El Chapo's wife, daughters appear in court
El Chapo's wife, daughters appear in court 04:47

The Brooklyn trial of accused Mexican drug cartel kingpin Joaquin "El Chapo" Guzman wrapped up its sixth week Thursday on an emotional note.

Guzman was reduced to tears when his wife, Emma Coronel Aispuro, who had been missing from court this week, made a return with their twin daughters, who were seen waving at their father.

The moment will likely have an impact on the jury, said criminal defense attorney and former prosecutor Vinoo Varghese.

"One of the things as defense lawyers we like to do is humanize our clients because, in the words of the government, they're the worst person in the world," Varghese said on CBSN. 

"The other thing that came out during the testimony was that apparently [El Chapo's] a very polite guy. So when he's on the phone, he's asking 'how are you doing'," Varghese said, referring to some of the government's recorded conversations. 

El Chapo Prosecution
Emma Coronel leaves federal court in the Brooklyn borough of New York with her daughters, June 26, 2018.  Mary Altaffer/AP

Guzman has pleaded not guilty to a 17-count indictment that includes charges of drug smuggling, money laundering and conspiring to murder. Intense security was put in place around the federal courthouse in Brooklyn after Guzman, 61, twice escaped Mexican jails. 
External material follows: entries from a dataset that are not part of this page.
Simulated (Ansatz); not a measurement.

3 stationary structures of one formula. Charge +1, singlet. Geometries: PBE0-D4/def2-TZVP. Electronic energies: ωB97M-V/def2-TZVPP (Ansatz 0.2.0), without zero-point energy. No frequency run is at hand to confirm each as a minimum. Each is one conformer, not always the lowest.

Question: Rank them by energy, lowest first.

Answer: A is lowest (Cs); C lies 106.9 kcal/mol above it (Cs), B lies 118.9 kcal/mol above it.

Two of Guzman's attorneys are now banned from using cellphones inside the federal courthouse because they allegedly gave his wife one to use during the proceedings. Michael Lambert and Mariel Colon Miro denied the allegations but U.S. District Court Judge Brian Cogan Thursday admonished the duo for their "lack of candor."

"I know [Cogan] very well. I tried two cases before him," said Varghese "He is a no-nonsense tough judge — tough on everybody."

Before the trial adjourned for a two-week break for the holidays, an ATF firearms expert showed jurors the weapons the government says El Chapo and members of his Sinaloa Cartel frequently used to carry out drug operations, including an AK-47 and a grenade launcher.

"They got to keep the jury entertained. I mean just in the first week, some of the jurors were falling asleep," said Varghese.

Guzman's attorneys have argued their client is actually the fall guy for his longtime partner, Ismael "El Mayo" Zambada Garcia, who allegedly paid off Mexican government officials and is believed to be still at large in Mexico.

Judge Cogan has cautioned Guzman's defense team against making statements that might not be supported by evidence, but "yesterday there was testimony about a former Mexican security chief receiving bribes," Varghese said, "so some of this stuff that he's talking about is coming out and if they can tie all this together, I think there's a chance El Chapo could walk."